A black and white portrait of Jack Steinberger in his office standing by a large blackboard covered in chalk writing

Credit: Sophia Elizabeth Bennett/CERN

When particle physicist Jack Steinberger began his career in 1945, scientists knew about only a handful of subatomic particles. Today, dozens are evident, and their basic building blocks are codified in the standard model of particle physics. Steinberger, who has died aged 99, contributed throughout — from discovering particles to grouping them. He shared the Nobel Prize in Physics in 1988 (with Melvin Schwartz and Leon Lederman) for a 1962 experiment that revealed the existence of two distinct types of an enigmatic particle: the neutrino.

Neutrinos barely interact — they can pass right through Earth. They have no electric charge and respond to the ‘weak’ nuclear force, which acts within atomic nuclei and governs radioactivity. They were predicted in the 1930s, to account for the unexplained energy released alongside electrons in radioactive decay. Steinberger and his colleagues showed that there was more than one type of neutrino. They found a second, associated with the muon — a particle similar to the stable electron but 200 times heavier and with a shorter lifetime. Steinberger also helped to pin down the properties of quarks, the ultimate constituents of protons and neutrons.

Born into a Jewish family in Germany, Steinberger was evacuated soon after the Nazis came to power, arriving in the United States in 1934. His foster parents in Chicago, Illinois, ensured that he received a high-school education and reunited his family there in 1938. Steinberger first studied chemistry at the University of Chicago. He joined the US Army on his graduation in 1942, less than a year after the United States entered the Second World War. He worked with physicists at the Massachusetts Institute of Technology in Cambridge on the use of radar to improve the accuracy of aircraft bombing.

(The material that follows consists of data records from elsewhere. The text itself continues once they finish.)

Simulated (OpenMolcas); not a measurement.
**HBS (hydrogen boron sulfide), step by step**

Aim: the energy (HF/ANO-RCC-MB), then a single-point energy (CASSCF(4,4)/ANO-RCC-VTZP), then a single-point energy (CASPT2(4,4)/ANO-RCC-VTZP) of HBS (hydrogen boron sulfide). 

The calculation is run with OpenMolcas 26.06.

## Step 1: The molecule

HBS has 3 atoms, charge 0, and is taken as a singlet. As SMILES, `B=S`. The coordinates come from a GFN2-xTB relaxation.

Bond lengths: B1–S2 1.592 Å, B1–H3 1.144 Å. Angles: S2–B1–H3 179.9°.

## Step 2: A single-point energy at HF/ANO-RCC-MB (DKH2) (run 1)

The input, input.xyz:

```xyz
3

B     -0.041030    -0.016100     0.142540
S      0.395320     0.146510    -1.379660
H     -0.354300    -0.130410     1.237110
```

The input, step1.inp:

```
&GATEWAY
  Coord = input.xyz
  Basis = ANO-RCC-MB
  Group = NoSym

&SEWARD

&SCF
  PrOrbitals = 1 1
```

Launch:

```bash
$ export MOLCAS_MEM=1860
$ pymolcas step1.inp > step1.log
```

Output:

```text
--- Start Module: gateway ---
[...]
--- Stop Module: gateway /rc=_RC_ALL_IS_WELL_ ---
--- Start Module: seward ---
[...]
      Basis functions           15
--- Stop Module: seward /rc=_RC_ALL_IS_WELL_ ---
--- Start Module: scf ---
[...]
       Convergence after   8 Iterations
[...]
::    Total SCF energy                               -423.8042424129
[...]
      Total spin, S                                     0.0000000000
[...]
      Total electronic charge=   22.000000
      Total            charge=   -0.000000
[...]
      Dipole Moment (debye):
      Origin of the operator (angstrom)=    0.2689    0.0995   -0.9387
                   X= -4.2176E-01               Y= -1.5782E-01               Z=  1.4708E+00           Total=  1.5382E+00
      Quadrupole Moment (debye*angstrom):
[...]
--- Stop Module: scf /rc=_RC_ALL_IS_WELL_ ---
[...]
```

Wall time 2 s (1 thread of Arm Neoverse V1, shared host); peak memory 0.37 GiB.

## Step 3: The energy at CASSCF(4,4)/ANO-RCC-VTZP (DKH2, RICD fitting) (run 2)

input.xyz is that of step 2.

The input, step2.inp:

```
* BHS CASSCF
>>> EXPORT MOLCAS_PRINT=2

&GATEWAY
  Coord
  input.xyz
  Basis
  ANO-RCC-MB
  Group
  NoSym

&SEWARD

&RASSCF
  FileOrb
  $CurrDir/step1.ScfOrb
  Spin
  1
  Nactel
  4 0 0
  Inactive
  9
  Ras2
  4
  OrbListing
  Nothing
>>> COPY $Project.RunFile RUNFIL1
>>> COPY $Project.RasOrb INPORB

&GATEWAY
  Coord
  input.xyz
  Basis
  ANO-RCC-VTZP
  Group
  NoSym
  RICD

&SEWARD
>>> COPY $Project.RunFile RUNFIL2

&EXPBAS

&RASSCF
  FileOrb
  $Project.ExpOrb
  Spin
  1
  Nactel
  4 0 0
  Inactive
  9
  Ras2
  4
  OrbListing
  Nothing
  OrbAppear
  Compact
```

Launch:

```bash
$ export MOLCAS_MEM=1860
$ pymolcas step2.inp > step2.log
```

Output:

After the war, Steinberger returned to the University of Chicago to pursue physics research. He was supervised by Nobel laureate Enrico Fermi, who had demonstrated the first nuclear chain reaction. Fermi, who had also worked on the theory of the neutrino and coined its name, pointed him to a puzzle concerning the decay of the muon, which had been found in cosmic rays in 1936. The particle broke down into an electron and missing energy. Steinberger attributed the energy to not one but two neutrinos, a hypothesis he confirmed experimentally in 1948.

The desire to exploit new facilities and techniques was a hallmark of Steinberger’s research. In 1949, he joined the Radiation Laboratory at the University of California, Berkeley, where he used an innovative accelerator to study another cosmic-ray particle, the pion. He showed the existence of the short-lived electrically neutral pion, the lifetime of which he had earlier calculated theoretically. But he left for Columbia University in New York City in 1950, owing in part to his refusal to sign an anti-communist oath. There, he exploited the newly invented bubble chamber — which reveals trails of fast-moving particles in liquid propane or hydrogen — to make discoveries about the plethora of new particles that were being unearthed. These included ‘strange’ particles, so called because they decay more slowly than expected.

It was at Columbia that Steinberger and his colleagues conducted their Nobel-prize-winning experiment. Steinberger’s former student Schwartz worked out how to make a beam of high-energy neutrinos. The team harnessed a new accelerator at the Brookhaven National Laboratory, New York, and built a fast-acting detector that made particle tracks visible as trails of sparks. It was on a massive scale. A 13.5-metre-thick steel shield, made from armour plates from scrapped warships, was used to block all particles except neutrinos, and a 10-tonne spark chamber was constructed to spot the ones produced.

Steinberger moved to Europe in 1968 to CERN, the particle-physics laboratory near Geneva, Switzerland. The multiwire chamber, which had just been invented there, was able to collect data thousands of times faster than a bubble chamber could. Steinberger used it to extend his studies of strange particles. In 1983, he led the design and construction of a large experiment called ALEPH to exploit CERN’s Large Electron–Positron collider. In 1989, ALEPH helped to demonstrate that there can be no more than three types of neutrino — the electron and the muon neutrinos, and a third associated with the tau particle, another ‘heavy electron’ discovered in 1975. This neatly completed the story that Steinberger had begun with his PhD thesis.

Steinberger retired from CERN in 1986, but continued to work with ALEPH researchers until the mid-1990s. He extended his interests to astrophysics and climate change, and in 2015 joined other Nobel prizewinners in signing the Mainau Declaration, urging governments to limit greenhouse-gas emissions.

Jack Steinberger was admired for his instinct and prowess as an experimental physicist, his intellect as a teacher and supervisor, and for being a great friend. He was not always right — after losing one bet with theorist friends about an aspect of physics, he paid up with good wine. He had a deep interest in how nature works, and enjoyed mountaineering and sailing.

Uninterested in prizes, he often reiterated his belief that “the pretension that some of us are better than others [is not] a good thing”. He felt he been dealt lucky cards in his life, and expressed his deep gratitude to the Chicago family who gave him opportunities as a child. In his words: “You have only one life: whatever crops up, crops up.”